Interesting--from many angles. As an older student at a community college, I am older than most of my professors. I also have been brought up to raise my hand in class, so there's a certain amount of respect I not only feel, but feel is necessary towards authority. Not until I went through three of his classes and now sit beside him on an equal basis in a writing group have I been able to call my former professor by his first name. So it's not just culturally generated but generational as well.

A second point I'd like to make is that while I too am a laidback jeans & flannel shirt type in my adamant old age, I have "tested" student reaction to me by wearing a dress, or a more matronly outfit to see if it made a difference. It did; the younger students seemed a bit more aloof or intimidated, while the older ones simply asked if I were going to a job interview or a funeral.


I let my students call me whatever they feel comfortable with, which is usually my first name. But I remember that throughout my undergraduate education and for most of my career as a grad student I insisted on addressing my instructors as "Professor x" rather than by their first names -- even when this provoked bemusement or irritation. As it seemed to me then, being on a first name basis with one's instructors was just a way of obscuring the real power relation. (This is where a college instructor is different from a pastor -- the latter may demand your respect, but has no material power over you.) Who benefits from maintaining a veneer of equality when the fundamental reality is very different? As I say, I felt strongly about this once; I guess I haven't worried about it so much now that I'm on the other end of the power differential, which maybe just goes to prove my (original) point.

Ophelia Payne

Are you working on the "hot prof" thing, or what? ;)


After teaching for a year or so, I realized that women spend a lot more on their clothes than mael profs. One man in my hallways wears jeans, a Vikings sweatshirt, and tennis shoes. I vowed to not wear dry clean clothes or nylons. I wear sweatshirts if they say "Bethel", jeans, pants, sometimes dresses, but very rarely. I agree- students seem comfortable when I'm comfortable. And they call me "Jenell", "Dr. Paris" or "Professor." I just don't let them call me Mrs. Paris - seems like I'm teaching little kids.

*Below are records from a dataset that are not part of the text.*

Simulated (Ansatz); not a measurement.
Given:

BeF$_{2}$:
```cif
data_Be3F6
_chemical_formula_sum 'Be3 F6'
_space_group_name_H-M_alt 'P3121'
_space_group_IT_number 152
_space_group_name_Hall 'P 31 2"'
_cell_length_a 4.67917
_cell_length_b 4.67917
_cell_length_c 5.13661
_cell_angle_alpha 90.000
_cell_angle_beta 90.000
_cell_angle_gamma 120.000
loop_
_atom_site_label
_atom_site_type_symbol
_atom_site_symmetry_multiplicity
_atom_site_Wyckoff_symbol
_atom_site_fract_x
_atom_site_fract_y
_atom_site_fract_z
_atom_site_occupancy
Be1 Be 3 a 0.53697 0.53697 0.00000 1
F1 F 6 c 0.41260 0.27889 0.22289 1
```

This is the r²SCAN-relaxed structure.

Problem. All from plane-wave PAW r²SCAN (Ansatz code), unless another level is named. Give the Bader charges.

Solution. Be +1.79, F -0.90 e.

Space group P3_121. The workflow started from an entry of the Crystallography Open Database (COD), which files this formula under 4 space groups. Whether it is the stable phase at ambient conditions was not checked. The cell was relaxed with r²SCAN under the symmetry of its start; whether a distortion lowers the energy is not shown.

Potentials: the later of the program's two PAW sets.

Jenell, I'd never thought about the impact of "Mrs." in a college setting, but you're right, it is redolent of the elementary school.

Pip, I'm intrigued by your reasoning (that is usually the case, beloved brother). But even though it may be a fiction, I think it is especially important in gender studies classrooms to create non-hierarchical learning environments. Of course I still have the power of the gradebook. But if I, as a male prof, can call my female students by their first names while they can only address me by my title, than I have a "right of access" to them which is not reciprocal. That seems really damaging to me.

Ophelia -- no. If I were working the "hot prof" angle, I would wear my smashing French Connection vinyl pants, Bruno Magli ankle boots, and a really terrific Armani Xchange black silk shirt (untucked). Now you know.


Two things:

#1- You have corrupted me...as if I weren't into clothes already, but your couple of mentions of Lucky jeans over at my site induced me to buy a pair last week. I'm not exactly complaining, because after trying on probably about fifteen pairs, I absolutely love the ones I bought.

#2- A question: How do you square your tattoos with your religious beliefs? Did you get them before you were very religious? I ask because I got a tattoo a few years ago during a not so spirtual time in my life, and now I really regret having scarred my body. Your thoughts? (I sense that I have inspired a post topic for you.)


"Mrs. Paris" also suggests that my qualifications and identity derive from my marital status.

Ginger, my family believes that tatooing (and cremation, too) is forbidden by scripture because it is a form of witchcraft. I think this comes from an obscure passage in Leviticus or Numbers about the practice of witchcraft. Its relevance is limited to that cultural context, and it is nowhere repeated by Jesus or established for the New Testament church. Tattooing, like cremation, isn't necessarily tied to witchcraft - but it apparently was in that culture.

I think the sacred taboo against tatooing is sort of a Christian 'urban legend' propagated by people who just don't like tatoos.


I only teach a single evening class a term at a small christian university. Most of the students are fresh graduates from an undergrad program. There are a few older students thrown in for good measure. I was one who was never comfortable calling a prof by his or her first name. As a prof myself, I really want them to call me by my first name. I always try to change from a suit into comfortable clothing, i.e. jeans, before class for my own comfort, plus the rooms are always really cold! My students seem to be really comfortable with both my dress and using my first name. I'm wondering, however, if that has to do with the fact that I am the youngest prof teaching in this program, I look younger than I am, I'm really small in stature and I'm female? I also wonder if the fact that they know I'm only an adjunct and teach part time after getting off of my "regular" job as opposed to the true "academic" faculty makes me appear more accessible?


I'm planning a post soon (next week) that will go into this in a bit of depth -- you raise some great points, Black Coffee, about gender/stature/age/status and the classroom, points that I think need to be brought into the discussion.


One of the things I can't stand about teaching in the public schools is being called "Mrs. Gaut". At the alternative school where I worked, for six years I was called "Miz G". I'm definitely not a formal person.

I am debating whether or not to go for my Ph.D. at some point in the next couple of years. I agree that "Doctor" is pretentious, but I know a lot of people who like to work that title! Blech.


I'm a young lecturer myself, and the last couple of semesters I've had a handful of students spontaneously begin calling me "Mister Gabe." The combination of a title and first name is, I think, another Southern tradition, one I grew up with, and to me it strikes just the right balance -- I'm too young to be overly formal, but need to present authority. In the upcoming fall semester I'm going to suggest it as a preference.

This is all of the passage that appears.